Subject the wheel to whatever loads it might at worst encounter during its use. If it's a rear wheel, climb many hills seated while carrying maximum weight panniers on your rear rack. If it's a disc brake front wheel, brake often so hard that your rear wheel rises to the ground, with as much cargo on the bike as you can put there. Whenever encountering a curb, ride over it as fast as you can without pinch-flatting your tubes.
I have found it doesn't take many hundred kilometers to reveal whether a wheel is going to fail in a catastrophic total and complete loss of tension in all spokes. It could be a poor pair of wheels are ok for some people, for example those who weigh no more than 70 kg. If the wheels last 1000 km, I can be reasonably confident they don't fail due to a complete and total loss of spoke tension. They might still fail due to spoke fatigue in 10 000 - 100 000 km, though, so even and high spoke tension still has some value.
If/when the wheel fails, then it's time to decide what to do (on most rims losing all spoke tension is not dangerous, you'll notice it). I have found that many (most?) bike shops don't know what makes a wheel durable. Their solution appears to be to put some thread glue into the spoke nipple threads and quickly put some (but not enough) tension on the spokes, unevenly. Well theoretically this might withstand the "does it last 1000 km?" test but on one pair of wheels where the bike shop glued the threads, I found the rear wheel is still creaking when I climb hills. Most likely due to uneven spoke tension.

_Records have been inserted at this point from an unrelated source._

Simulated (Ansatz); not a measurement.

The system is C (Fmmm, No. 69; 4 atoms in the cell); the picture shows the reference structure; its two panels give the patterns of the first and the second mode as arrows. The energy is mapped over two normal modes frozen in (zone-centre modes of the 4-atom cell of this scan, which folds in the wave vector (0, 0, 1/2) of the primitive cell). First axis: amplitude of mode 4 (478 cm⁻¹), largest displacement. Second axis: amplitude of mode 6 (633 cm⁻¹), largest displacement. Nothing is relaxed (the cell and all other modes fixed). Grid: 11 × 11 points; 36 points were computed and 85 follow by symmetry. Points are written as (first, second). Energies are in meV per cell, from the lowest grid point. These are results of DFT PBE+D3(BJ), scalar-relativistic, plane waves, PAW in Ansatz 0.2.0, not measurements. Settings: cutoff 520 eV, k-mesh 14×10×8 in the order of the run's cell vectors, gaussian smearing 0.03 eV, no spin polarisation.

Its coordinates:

However, a second approach could be to find a good bike mechanic with knowledge on wheelbuilding but most do a poor job and I don't know where to look for "mechanics with good wheelbuilding skills". It's almost easier to learn the skill yourself because that's about what you need to ask few questions about wheelbuilding from a bike mechanic to estimate whether you can trust their wheels. If you're not a software developer, you don't know how to hire software developers. If you're not a wheelbuilder, you don't know how to hire wheelbuilders.
A third approach might be to either build yourself a new pair of wheels or to tension the wheel yourself to an even and high spoke tension.
On my wheels that were thread-glued by a bike shop, I still haven't used them after I found they creak. They're my spare wheels. I replaced them by a pair of wheels that I built from the beginning, not finding the 28 spokes, lack of double eyelets and so-called "tubeless ready" rims where mounting a normal tire takes an hour and three tube punctures adequate (I use 36-spoke wheels).
If you find the wheels adequate, e.g. if they have double eyelets, triple-butted spokes, 36 spokes per wheel, if it's easy to mount tires and everything else is ok too apart from equal and high spoke tension, you might want to touch up the wheels yourself if they fail due to lack of spoke tension. The thread glue most bike shops would put there would just be a hindrance in the eventual necessity of touching up the wheels yourself.
Maybe some day I put the deficient 28-spoke wheels with thread glue into a truing stand and see what I can do for them.